There are now two types of Democratic presidential candidates, the ones who promise to end the occupation of Iraq, and the ones who say they may very well keep it going for another four years.
MSNBC hosted another Democratic presidential debate Wednesday evening. Due to a technical error, the cable network failed to identify itself as a subsidiary of General Electric, a major weapons maker. Due to another technical shortcoming, viewing the debate streaming live on the MSNBC website was slow and choppy, and no recorded file was made available after the fact, just little segments selected by GE.

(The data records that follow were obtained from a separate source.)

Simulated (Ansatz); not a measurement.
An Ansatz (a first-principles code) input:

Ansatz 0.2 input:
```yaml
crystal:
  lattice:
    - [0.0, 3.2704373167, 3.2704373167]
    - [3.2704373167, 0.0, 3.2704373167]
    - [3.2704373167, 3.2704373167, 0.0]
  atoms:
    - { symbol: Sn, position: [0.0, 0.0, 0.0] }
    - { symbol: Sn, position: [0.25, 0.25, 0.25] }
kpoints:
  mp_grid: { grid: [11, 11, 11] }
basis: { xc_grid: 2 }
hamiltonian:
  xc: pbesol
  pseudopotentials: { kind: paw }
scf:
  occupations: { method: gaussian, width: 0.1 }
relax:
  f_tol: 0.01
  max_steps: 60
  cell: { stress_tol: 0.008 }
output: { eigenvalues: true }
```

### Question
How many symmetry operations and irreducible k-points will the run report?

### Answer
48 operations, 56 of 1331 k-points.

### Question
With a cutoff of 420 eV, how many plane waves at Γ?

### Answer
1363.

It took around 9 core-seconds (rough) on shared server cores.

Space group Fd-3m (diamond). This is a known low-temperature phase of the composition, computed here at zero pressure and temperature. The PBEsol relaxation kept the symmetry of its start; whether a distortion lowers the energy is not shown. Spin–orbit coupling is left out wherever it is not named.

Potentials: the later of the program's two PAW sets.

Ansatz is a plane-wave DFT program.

I tried my best to watch the opening questions, and could see enough to be glad I couldn't see more. GE spokesman Tim Russert was asking each Democratic candidate whether he or she would get all US troops out of Iraq by 2013. And they were saying no. I swear: no matter how low you set the bar, these people still can't clear it. But setting the bar low was the whole point. Even Congressman Dennis Kucinich, who said he'd have everyone out of Iraq by April 2009, did not have time to mention the key buried fact that he alone in Congress has been willing to mention: Americans elected a new Congress in 2006 to end the occupation in 2007, and Congress has the power to do that. The whole discussion of ending the occupation of Iraq THIS year did not exist. The radical position has now become ending the killing in 2009.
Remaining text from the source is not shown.